Why, you ask? The grace period provided by the ATF is only 120 days and historically speaking the ATF has not been quick to issue tax stamps. We know that tens of millions of pistol braces have been sold to Americans (at the minimum). Imagine if simply 1 million applicants decided to go for compliance. Hardly anyone would ever receive a tax stamp, be it for a SBR or suppressor at that point. The system would be so gummed up the ATF would probably give up and have to ask Congress for additional funds to hire more staff at that point.
Additionally, let us be reminded it was the 5th Circuit of Appeals that (while en banc) overturned the bump stock ban. Yes, that’s the same Circuit to which we filed for our preliminary injunction (and we got it) against the ATF’s rule against 80 percent frames and lower receivers. Their reasoning - the ATF’s “rule” that banned bump stocks was unconstitutional. So we’ve got an ATF rule that was struck down by the 5th Circuit, and the same court which granted us a temporary restraining order against the ATF for another one of their rule…
It doesn’t bode well for the ATF’s “rule” on stabilizing braces either. We’re likely to see several lawsuits be filed for this situation in the very near future so stay tuned for more information and updates. More importantly, stay free.
ATF to target Smoke Grenades and Distraction Devices in new rule?
Photo Source: IWA International
Another product that the ATF may have set their sights on include smoke grenades and sound distraction devices. If you’ve been an airsofter or paintballer this is incredibly sad as these relatively well priced products bring a higher level of realism to a fun game.
For the everyday larper like us, they’re vital training tools and at the very least… really fun to use for digital content creation. We first got wind of this from I.W.A. International’s Instagram post that reveals they may be privy to information the public is not yet aware of.
So if there was ever a time to stock up on distraction devices or smoke grenades, now might be then. Or, you could hold your breath and hope that the ATF loses its ability to make arbitrary “rules” that are treated like law and policy.
When that may happen? With the developments we saw in 2022, you can bet 2023 is going to be just as wild in the courts. Never have there been more tactical classes being offered by former members of the military or law enforcement.
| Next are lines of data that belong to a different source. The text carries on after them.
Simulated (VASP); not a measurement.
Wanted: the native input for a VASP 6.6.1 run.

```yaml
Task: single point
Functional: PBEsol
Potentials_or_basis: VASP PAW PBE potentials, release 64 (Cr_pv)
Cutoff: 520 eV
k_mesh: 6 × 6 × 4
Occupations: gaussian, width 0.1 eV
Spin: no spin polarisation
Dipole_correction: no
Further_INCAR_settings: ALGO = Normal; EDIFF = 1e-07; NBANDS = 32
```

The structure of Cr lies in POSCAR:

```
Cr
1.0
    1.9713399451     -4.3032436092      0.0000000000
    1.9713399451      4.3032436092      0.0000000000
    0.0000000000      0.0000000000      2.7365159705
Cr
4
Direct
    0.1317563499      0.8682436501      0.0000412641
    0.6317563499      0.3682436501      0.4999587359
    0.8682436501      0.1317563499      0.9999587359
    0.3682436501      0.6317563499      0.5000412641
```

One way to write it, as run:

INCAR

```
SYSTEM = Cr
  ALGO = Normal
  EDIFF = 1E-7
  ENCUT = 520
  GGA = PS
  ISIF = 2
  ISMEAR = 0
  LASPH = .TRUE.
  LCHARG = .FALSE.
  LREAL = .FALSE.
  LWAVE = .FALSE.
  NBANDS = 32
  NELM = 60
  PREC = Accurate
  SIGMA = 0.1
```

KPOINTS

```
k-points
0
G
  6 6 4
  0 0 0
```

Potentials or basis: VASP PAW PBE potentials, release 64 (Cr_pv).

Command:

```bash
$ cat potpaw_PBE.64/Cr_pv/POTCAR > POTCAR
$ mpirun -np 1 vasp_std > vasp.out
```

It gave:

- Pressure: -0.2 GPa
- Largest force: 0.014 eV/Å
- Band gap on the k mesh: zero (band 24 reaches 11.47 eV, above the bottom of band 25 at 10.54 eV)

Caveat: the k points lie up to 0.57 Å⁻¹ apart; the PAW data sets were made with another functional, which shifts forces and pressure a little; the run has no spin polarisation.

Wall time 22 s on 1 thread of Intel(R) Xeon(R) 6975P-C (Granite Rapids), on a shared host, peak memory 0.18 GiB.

Whether you need these tools for fun or for some more serious training that covers room clearing, etc. — some other brands that make fun smoke grenades can be found from Enola Gaye. If you’re looking for a more affordable alternative to simulate a distraction device, consider Thunder B’s from Hakkotsu.
If or when the ATF releases a new proposed rule to ban these products from civilian ownership we will let you all know as that situation develops.
Biden blasted for repeating false claims about guns at MLK event
Photo Source: Gins Ivuskans via Shutterstock
What does it say when Biden uses an event meant to celebrate and remember Martin Luther King Jr. to spread misinformation and falsities about gun culture and control?
Our sleepy commander in chief seems to think it's the perfect time to repeat gun claims that have been repeatedly debunked. Some of which include:- “I am going to get ‘assault weapons’ banned.”
- “...and ban the number of bullets that go in a magazine.”
- “Deer aren’t wearing kevlar vests out there.”- “If you need to worry about taking on the federal government, you need some F-15’s. You don’t need an AR-15.”
The Twitter comments to the event and recording of Biden’s remarks were so well said there’s really not much for us to say that can be considered as novel.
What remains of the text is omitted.